[QODLink]
Europe
Serbs jailed over Croatia massacre
War crimes court sentences 13 Serbians to jail for killing 200 Croats in 1991.
Last Modified: 12 Mar 2009 20:36 GMT

Serbia looks to punish those responsible for atrocities committed under the rule of Milosevic [File: EPA]

Serbia's war crimes court has jailed 13 Serbians for the 1991 killing of 200 Croats in one of the worst massacres of the Balkan conflicts of the 1990s.

The court judges handed the maximum 20-year sentence to seven of the former soldiers, six others were imprisoned for between five and 15 years.

The killings took place in November 1991 at a pig farm near the eastern Croatian town of Vukovar during Croatia's war for independence.

The case has been seen as a test of the Serbian judiciary's ability to punish Serbs responsible for atrocities committed during the wars that took place under the rule of Slobodan Milosevic, the former president.

'Inhumanely treated'

The Croatians, who were prisoners of war, were separated into groups of seven to eight and sprayed with machine-gun fire before their bodies were dumped into a mass grave.

Those showing signs of life were shot in the head with pistols.

Vesko Krstajic, the chief judge, said: "The defendants are guilty because they killed, tortured and inhumanely treated the war prisoners."

Bruno Vekaric, the prosecution spokesman, said: "The seven maximum sentences should represent some satisfaction for the victims' families."

Five of the 18 defendants were acquitted in the rulings, made at the end of a retrial which was ordered after the supreme court overturned the original verdicts reached in 2005.

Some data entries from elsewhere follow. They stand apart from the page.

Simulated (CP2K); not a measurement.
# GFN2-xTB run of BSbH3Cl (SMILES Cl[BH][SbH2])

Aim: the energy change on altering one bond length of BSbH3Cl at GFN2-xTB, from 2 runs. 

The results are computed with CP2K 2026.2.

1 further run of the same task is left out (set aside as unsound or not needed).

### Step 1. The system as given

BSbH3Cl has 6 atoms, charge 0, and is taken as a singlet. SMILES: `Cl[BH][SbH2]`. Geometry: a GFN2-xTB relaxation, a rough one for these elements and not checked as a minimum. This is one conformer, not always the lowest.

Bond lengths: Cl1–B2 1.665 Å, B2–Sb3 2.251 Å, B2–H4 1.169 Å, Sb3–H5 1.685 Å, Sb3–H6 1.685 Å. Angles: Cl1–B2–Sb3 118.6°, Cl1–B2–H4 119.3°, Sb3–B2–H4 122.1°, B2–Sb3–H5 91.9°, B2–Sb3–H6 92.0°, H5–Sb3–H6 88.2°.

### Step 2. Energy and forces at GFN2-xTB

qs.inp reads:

Prosecutors said they would appeal against the acquittals.

Gunned down

Some of the victims' family members were not satisfied with the verdict because of the acquittals.

Marica Skulic, whose 26-year-old son was killed, said: "This verdict won't get me back my son. My only hope is that it will help that such crimes never happen again."

Croatia's 1991 declaration of independence from the former Yugoslavia triggered a rebellion by its ethnic Serbs, who with Belgrade's backing captured a third of the republic's territory.

The rebellion was crushed in 1995, and Croatia recaptured the territory.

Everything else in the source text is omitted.